Hokey Design Specification#

Author: Glitchlings Expressive Lengthening Working Group \ Last Updated: 2025-10-26

1. Overview#

Hokey is Glitchlings' expressive lengthening agent. The refreshed design grounds its behaviour in two strands of sociolinguistic research:

Gray et al. (2020) – expressive lengthening as affect signalling on social media, with correlations to sentiment, vowel nuclei, and sibilant codas.
Brody & Diakopoulos (2011) – pragmatic cues (interjections, punctuation, discourse markers) that predict when people stretch tokens for emphasis online.

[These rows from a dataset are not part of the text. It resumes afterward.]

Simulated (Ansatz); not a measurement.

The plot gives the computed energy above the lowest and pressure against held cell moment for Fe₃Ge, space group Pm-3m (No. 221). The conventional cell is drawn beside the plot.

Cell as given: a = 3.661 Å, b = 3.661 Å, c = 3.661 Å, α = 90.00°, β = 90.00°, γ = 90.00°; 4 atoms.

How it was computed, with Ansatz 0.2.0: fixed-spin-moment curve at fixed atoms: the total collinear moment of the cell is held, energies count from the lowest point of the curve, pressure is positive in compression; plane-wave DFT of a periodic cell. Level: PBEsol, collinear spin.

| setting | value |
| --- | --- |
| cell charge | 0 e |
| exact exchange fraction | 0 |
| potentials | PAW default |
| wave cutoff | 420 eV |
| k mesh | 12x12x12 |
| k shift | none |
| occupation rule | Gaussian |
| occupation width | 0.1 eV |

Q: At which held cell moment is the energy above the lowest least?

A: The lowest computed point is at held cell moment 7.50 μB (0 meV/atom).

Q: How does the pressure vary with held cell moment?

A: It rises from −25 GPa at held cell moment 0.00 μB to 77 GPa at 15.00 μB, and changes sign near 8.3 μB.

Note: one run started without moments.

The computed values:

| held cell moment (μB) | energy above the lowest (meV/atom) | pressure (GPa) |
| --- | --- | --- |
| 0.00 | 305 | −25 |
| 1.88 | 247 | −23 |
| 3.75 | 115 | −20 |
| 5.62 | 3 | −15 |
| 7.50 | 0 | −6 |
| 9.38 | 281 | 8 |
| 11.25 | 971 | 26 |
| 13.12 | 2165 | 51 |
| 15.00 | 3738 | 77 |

The implementation translates these findings into a deterministic scoring and generation pipeline that favours naturally stretchable tokens, chooses linguistically plausible stretch sites, and samples human-like stretch lengths.

2. Stretchability Score#

For every alphabetic token, Hokey computes a composite Stretchability Score. Tokens that contain numbers, code identifiers, URLs, or social tags (@, #) are filtered out early.

S = w_lex * L + w_pos * P + w_sent * Σ + w_phon * Φ + w_ctx * C

Where each component is normalised to [0, 1] before weighting:

Component	Description	Motivation
`L`	Lexical prior derived from social-media frequency of stretched spellings.	Mirrors Gray et al.'s observation that some lemmas ("so", "lol", "yeah") are stretched far more often than others.
`P`	POS and discourse heuristics. Interjections, intensifiers, and sentence-final particles receive boosts; obvious nouns are damped.	Brody & Diakopoulos highlight pragmatic classes that invite elongation.
`Σ`	Sentiment windowing over a 5-token neighbourhood using polarity lexica. Positive bursts raise the score; sharply negative spans dampen it.	Expressive lengthening co-occurs with affect spikes.
`Φ`	Phonotactic cues: vowel nuclei, digraphs, sibilant/sonorant codas, and alternating bigrams.	Preserves pronounceability and keeps stretches anchored to vowel peaks.
`C`	Context cues such as terminal punctuation (`!`, `?`), repeated punctuation, capitalisation, and emoji adjacency.	Captures immediate emphasis signals.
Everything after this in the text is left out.